2.4.6 Rendering speed

2.4.6.1 Will POV-Ray render faster with a 3D card?

"Will POV-Ray render faster if I buy the latest and fastest 3D videocard?"

No.

3D-cards are not designed for raytracing. They read polygon meshes and then scanline-render them. Scanline rendering has very little, if anything, to do with raytracing. 3D-cards cannot calculate typical features of raytracing as reflections etc. The algorithms used in 3D-cards have nothing to do with raytracing.

This means that you cannot use a 3D-card to speed up raytracing (even if you wanted to do so). Raytracing makes lots of float number calculations, and this is very FPU-consuming. You will get much more speed with a very fast FPU than a 3D-card.
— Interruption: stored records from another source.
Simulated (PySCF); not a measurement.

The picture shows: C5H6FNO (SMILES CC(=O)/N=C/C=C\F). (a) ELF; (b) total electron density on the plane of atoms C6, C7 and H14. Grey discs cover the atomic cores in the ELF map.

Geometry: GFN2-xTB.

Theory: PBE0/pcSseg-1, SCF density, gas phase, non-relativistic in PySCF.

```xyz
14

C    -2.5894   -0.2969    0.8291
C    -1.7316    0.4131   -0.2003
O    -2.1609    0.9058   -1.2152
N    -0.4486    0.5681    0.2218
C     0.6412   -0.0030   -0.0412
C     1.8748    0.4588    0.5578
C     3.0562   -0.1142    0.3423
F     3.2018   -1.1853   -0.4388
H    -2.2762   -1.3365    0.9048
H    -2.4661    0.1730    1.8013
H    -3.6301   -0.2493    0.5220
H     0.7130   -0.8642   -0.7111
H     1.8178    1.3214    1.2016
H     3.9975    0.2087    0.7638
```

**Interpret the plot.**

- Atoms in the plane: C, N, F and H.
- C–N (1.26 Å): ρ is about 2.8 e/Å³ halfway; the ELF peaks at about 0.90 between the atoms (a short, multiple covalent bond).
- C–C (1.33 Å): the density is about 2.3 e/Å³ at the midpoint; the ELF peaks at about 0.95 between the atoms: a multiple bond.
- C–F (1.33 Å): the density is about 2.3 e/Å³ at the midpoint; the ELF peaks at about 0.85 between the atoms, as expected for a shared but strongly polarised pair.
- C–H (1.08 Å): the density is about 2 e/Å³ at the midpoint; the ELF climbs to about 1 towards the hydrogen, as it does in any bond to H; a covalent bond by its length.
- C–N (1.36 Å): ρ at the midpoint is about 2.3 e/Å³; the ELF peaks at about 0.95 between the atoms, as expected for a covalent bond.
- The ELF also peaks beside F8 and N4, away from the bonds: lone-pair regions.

What raytracing does is actually this: Calculate 1 pixel color and (optionally) put it on the screen. You will get little benefit from a fast videocard since only individual pixels are drawn on screen.

2.4.6.2 How do I increase rendering speed?

This question can be divided into 2 questions:

1) What kind of hardware should I use to increase rendering speed?

(Answer by Ken Tyler)

The truth is the computations needed for rendering images are both complex and time consuming. This is one of the few program types that will actualy put your processors FPU to maximum use.

The things that will most improve speed, roughly in order of appearance, are:

CPU speed
FPU speed
Buss speed and level one and two memory cache - More is better. The faster the buss speed the faster the processor can swap out computations into its level 2 cache and then read them back in. Buss speed therefore can have a large impact on both FPU and CPU calculation times. The more cache memory you have available the faster the operation becomes because the CPU does not have to rely on the much slower system RAM to store information in.
Memory amount, type, and speed. Faster and more is undoubtably better. Swapping out to the hard drive for increasing memory should be considered the last possible option for increasing system memory. The speed of the read/write to disk operation is like walking compared to driving a car. Here again is were buss speed is a major player in the fast rendering game.
Your OS and number of applications open. Closing open applications, including background items like system monitor, task scheduler, internet connections, windows volume control, and all other applications people have hiding in the background, can greatly increase rendering time by stealing cpu cycles. Open task manager and see what you have open and then close everything but the absolute necessities. Other multi-tasking OS's have other methods of determining open application and should be used accordingly.
And lastly your graphics card. This may seem unlikely to you but it is true. If you have a simple 16 bit graphics card your render times, compared to other systems with the same processor and memory but better CG cards, will be equal. No more no less. If you play a lot of games or watch a lot of mpeg movies on your system then by all means own a good CG card. If it is rendering and raytracing you want to do then invest in the best system speed and architecture your money can buy. The graphics cards with hardware acceleration are designed to support fast shading of simple polygons, prevalent in the gaming industry, and offer no support for the intense mathematical number crunching that goes on inside a rendering/raytracing program like Pov-Ray, Studio Max, and Lightwave. If your modeling program uses OpenGl shading methods then a CG card with support for OpenGL will help increase the speed of updating the shading window but when it comes time to render or raytrace the image its support dissapears.

2) How should I make the POV-Ray scenes so that they will render as fast as possible?

These are some things which may speed up rendering without having to compromise the quality of the scene:

Bounding boxes: Sometimes POV-Ray's automatic bounding is not perfect and considerable speed may be achieved by bounding objects by hand. These kind of objects are, for example, CSG differences and intersections, blobs and poly objects. See also: CSG speed.
Number of light sources: Each light source slows down the rendering. If your scene has many light sources, perhaps you should see if you can remove some of them without loosing much quality. Also replace point light sources with spotlights whenever possible. If a light source only lights a little part of the scene, a spotlight is better than a point light, since the point light is tested for each pixel while the spotlight is only tested when the pixel falls into the cone of the light.
Area lights are very slow to calculate. If you have big media effects, they are extremely slow to calculate. Use as few area lights as possible. Always use adaptive area lights unless you need very high accuracy. Use spot area lights whenever possible.
When you have many objects with the same texture, union them and apply the texture only once. This will decrease parse time and memory use. (Of course supposing that it does not matter if the texture does not move with the object anymore...)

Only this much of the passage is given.